How do I create an XPS document?

You can create an XPS document in any program you can print from, including the entire Microsoft Office system. To learn how to create an XPS document in Microsoft Office, go to the Microsoft Office Help and How-to Web site and search for information about how to save a file in XPS format.

To create an XPS document in other programs, such as Notepad or WordPad

  1. Click the File menu, and then click Print.

  2. In the Print dialog box, select Microsoft XPS Document Writer from the list of available printers, and then click Print.

  3. In the Save the file as dialog box, name your XPS document, and then click Save.

How do I view an XPS document?

While you can create an XPS document in any program you can print from, you can only view, digitally sign, or set permissions for an XPS document in the XPS Viewer, which is included in Windows Server® 2008 R2.

Double-click an XPS document to view it in the XPS Viewer; the document opens in the viewer automatically. To learn more about the toolbars and features in the XPS Viewer, see Using the XPS Viewer.

How can I verify and protect an XPS document?

You can verify an XPS document's authenticity with a digital signature and protect a document's contents with permissions.
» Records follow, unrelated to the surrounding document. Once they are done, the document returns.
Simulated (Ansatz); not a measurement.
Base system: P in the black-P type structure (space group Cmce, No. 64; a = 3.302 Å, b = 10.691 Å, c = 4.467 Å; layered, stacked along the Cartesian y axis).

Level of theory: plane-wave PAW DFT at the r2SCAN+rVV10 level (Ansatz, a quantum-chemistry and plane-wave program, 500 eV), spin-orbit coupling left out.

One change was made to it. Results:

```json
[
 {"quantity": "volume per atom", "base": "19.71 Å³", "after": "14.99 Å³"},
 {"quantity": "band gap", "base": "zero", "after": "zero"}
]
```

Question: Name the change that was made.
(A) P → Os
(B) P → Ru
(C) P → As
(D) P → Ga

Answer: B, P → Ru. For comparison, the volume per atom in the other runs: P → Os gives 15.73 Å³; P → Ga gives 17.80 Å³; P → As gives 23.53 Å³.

A digital signature serves two purposes: It enables you to verify that your XPS document hasn’t been changed since you signed it, and to verify another XPS document’s publisher so you can make sure it comes from a trusted source before you open it.

You can also create permission restrictions for your XPS document so that no one can view, copy, print, or digitally sign your document without your permission. You can set time restrictions on permissions, allow as many or as few permissions as you want to other users, and allow different users to have different levels of access.